It is going to be the devil’s own job clearing up the mess.


Assuming the money going missing from the Post Office’s Horizon System is all down to hacking (see my https://medium.com/@mickxharper/the-post-office-furore-solved-0951cb696ee1) there will have to be some radical rethinking about who is going to pay what and to whom. It is not an area of the law that the courts or compensation tribunals are particularly au fait with.

We had better acknowledge straight off that the people who actually made off with the loot are unlikely to be found. Even if they are, they won’t be in any position to pay much of it back. They are not professional cyberspace criminals, the sums of money involved each time (a few hundreds pounds) and the amount of effort required (daily monitoring) points rather to blaggers exchanging info on Dark Websites. Trying to round them up and handing out swingeing terms of community service hardly seems worth it.

Compensating nine hundred people unjustly convicted of various offences is worth it but before we come to that, what financial restitution is due the sub-postmasters? That is by no means clear cut.

If I send £100 to Amazon for the latest in exercise bike apparel but someone has hacked into my computer and has half-inched £50 of it, is Amazon liable? I’m fairly sure they will say not. I’m fairly sure the manufacturer of my computer will say not. I’m fairly sure Kaspersky who provide my cyber-security will say not. The only people I might have a case against is Zoot Money Transfers Inc whose good offices I used when sending the money to Amazon. Perhaps they will give me back my £50 on the grounds of their lax security.

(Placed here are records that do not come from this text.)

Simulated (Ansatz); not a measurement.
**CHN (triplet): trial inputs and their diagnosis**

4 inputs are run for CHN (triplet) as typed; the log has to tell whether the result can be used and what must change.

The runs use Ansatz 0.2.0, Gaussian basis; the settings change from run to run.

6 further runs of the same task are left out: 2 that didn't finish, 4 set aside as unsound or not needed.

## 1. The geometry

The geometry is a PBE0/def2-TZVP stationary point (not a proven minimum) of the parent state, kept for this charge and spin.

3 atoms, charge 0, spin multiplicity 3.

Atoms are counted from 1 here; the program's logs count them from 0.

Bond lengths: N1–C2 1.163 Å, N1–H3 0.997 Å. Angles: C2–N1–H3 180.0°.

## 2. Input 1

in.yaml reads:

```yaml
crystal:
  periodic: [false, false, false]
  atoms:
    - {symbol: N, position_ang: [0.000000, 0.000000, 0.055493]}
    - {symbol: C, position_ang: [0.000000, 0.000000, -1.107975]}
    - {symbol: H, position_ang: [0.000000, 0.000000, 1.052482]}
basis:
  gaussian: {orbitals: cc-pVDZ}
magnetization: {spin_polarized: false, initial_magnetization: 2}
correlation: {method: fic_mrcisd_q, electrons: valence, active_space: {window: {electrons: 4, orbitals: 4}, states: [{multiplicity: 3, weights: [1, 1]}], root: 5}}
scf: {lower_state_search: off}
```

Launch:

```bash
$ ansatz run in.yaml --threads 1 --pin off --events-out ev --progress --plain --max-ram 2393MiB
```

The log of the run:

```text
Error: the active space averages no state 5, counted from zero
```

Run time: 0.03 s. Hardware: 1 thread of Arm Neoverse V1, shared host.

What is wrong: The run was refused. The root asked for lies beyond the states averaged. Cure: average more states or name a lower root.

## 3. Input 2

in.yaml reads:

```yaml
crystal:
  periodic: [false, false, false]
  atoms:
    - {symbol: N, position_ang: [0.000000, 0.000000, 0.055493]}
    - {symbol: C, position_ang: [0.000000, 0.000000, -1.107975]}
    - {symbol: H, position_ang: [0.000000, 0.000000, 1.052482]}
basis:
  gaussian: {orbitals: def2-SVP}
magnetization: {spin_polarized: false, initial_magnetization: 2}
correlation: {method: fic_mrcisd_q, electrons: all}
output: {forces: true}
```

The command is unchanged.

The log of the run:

However…if I explain to Zoot Money Transfers Inc that, after discussing the matter with Amazon, I sent the missing fifty pounds out of my own pocket, that furthermore I carried on sending Amazon money, that I kept on losing bits and bobs until I had paid £50,000 out of my own pocket, I’m pretty sure Zoot Money Transfers Inc will explain to me that I can get lost. But supposing Zoot is a wholly-owned subsidiary of Amazon and Amazon demands I have to use Zoot if I want to buy anything? That’s the situation with Horizon and the Post Office. Mmm… that needs a bit of thinking about.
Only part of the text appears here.